Enhanced Computer Features
Tech Specs: Widescreen anamorphic, aspect ratio 2.35:1, DTS 51. Digital Surround Sound, THX-Ceritified, Dolby Digital 5.1 surround sound, French mono, English & French subtitles
By now, it's pretty clear that Pirates
of the Caribbean: The Curse of the Black Pearl is
more than just a good film. It single-handedly revived a
genre and made theater marquees safe for subtitles again.
So when it comes to buying the DVD, it's a no-brainer. Disney
only has one version available, so you have no option but
to get the two-disc set loaded down with extras. And not
just "some" extras," but over ten hours of bonus materials.

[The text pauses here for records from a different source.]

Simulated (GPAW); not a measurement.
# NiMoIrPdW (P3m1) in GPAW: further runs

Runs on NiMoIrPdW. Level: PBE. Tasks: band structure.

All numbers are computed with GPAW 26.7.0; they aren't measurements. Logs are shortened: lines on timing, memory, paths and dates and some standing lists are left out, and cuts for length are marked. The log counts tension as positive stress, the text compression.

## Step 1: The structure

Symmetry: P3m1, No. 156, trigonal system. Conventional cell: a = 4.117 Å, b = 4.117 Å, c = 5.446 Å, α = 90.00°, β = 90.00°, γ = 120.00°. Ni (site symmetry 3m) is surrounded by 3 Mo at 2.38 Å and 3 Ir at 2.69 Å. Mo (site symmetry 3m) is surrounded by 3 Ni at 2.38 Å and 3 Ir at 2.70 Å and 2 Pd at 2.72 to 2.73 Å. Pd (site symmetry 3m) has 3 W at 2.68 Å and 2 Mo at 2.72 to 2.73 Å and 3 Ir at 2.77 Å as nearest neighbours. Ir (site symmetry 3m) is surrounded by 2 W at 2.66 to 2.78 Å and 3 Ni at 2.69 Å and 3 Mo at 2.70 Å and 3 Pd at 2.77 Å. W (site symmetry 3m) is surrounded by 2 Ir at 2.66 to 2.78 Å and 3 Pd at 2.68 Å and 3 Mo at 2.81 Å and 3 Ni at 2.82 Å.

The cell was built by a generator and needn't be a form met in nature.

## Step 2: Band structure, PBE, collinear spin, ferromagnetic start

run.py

The real question then becomes, are you going to watch any
In a move that's almost overkill (and may be counting for at least six of those ten promised hours), the film comes with a choice of three audio commentaries. As a testament to his own enthusiasm for the project, star Johnny Depp sits in to discuss the film with director Gore Verbinski. Both are so laid-back and low key about the whole thing, though, as to be almost indistinguishable. While they have a few insightful anecdotes to mumble, they spend so much time praising the writers of the film that you might as well just jump right to that commentary.
Indeed, credited screenwriters Ted Elliott and Terry Rossio offer a lot in way of explaining story problems and structure, as well as how they reached the solutions they did. The two writers almost drown out the other two, hapless Stuart Beattie and Jay Wolpert, who wrote earlier drafts that even in their own explanations sound far less interesting. A note of quiet defensive desperation creeps into Beattie's and Wolpert's voices, but little in the way of real value.
Uber-producer Jerry Bruckheimer teams with Keira Knightley and Jack Davenport for the third commentary. While Bruckheimer is interesting, a man who really knows how to make his formula work, the two actors seem more dazzled to just be included. At any rate, and as is often the case with commentary, a lot of the intriguing behind-the-scenes information gets offered much more succinctly in a behind-the-scenes documentary.
The second disc is loaded with such material. If you're really just interested in a quick overview of the whole thing, the main documentary should be enough. It takes the viewer all the way through the film's premiere, with an insidiously clever little Disney marketing trick: though the premiere took place at Disneyland, the sign they show is for Disney's California Adventure. Do not be fooled, people; that park has no pirates. Nor any foot traffic.
But Disneyland does have pirates, and because of that, some of the extras have a little extra bit of cool. This disc set delves deeply into the origins of the ride that inspired the film, much of it to be viewed leisurely on your computer. (Once again, as a Mac user, I'm plumb screwed on that front.) However, straight out of the Disney archives comes a television special discussing the ride's opening, including footage of Walt explaining his excitement for it to a wide-eyed all-American happening chick from his conservative '60's America.
Watching this special actually gives you a better sense of the basic "plot" of the ride itself. Sections of the soundtrack now drowned out by the song finally become clear. And as a bonus, you're seeing the non-p.c. original version of the ride; a few elements have been changed as to not offend women - for we know perfectly well that pirates would take a fine slice of roast beef over a buxom wench any day.
Of course, it still all boils back down to the film - which loses none of its luster in the great transfer done by Buena Vista. It still feels a little bulky to me, but when it's at its highest moments, Pirates of the Caribbean is one heck of a ride. So turn up the surround sound and shiver your timbers.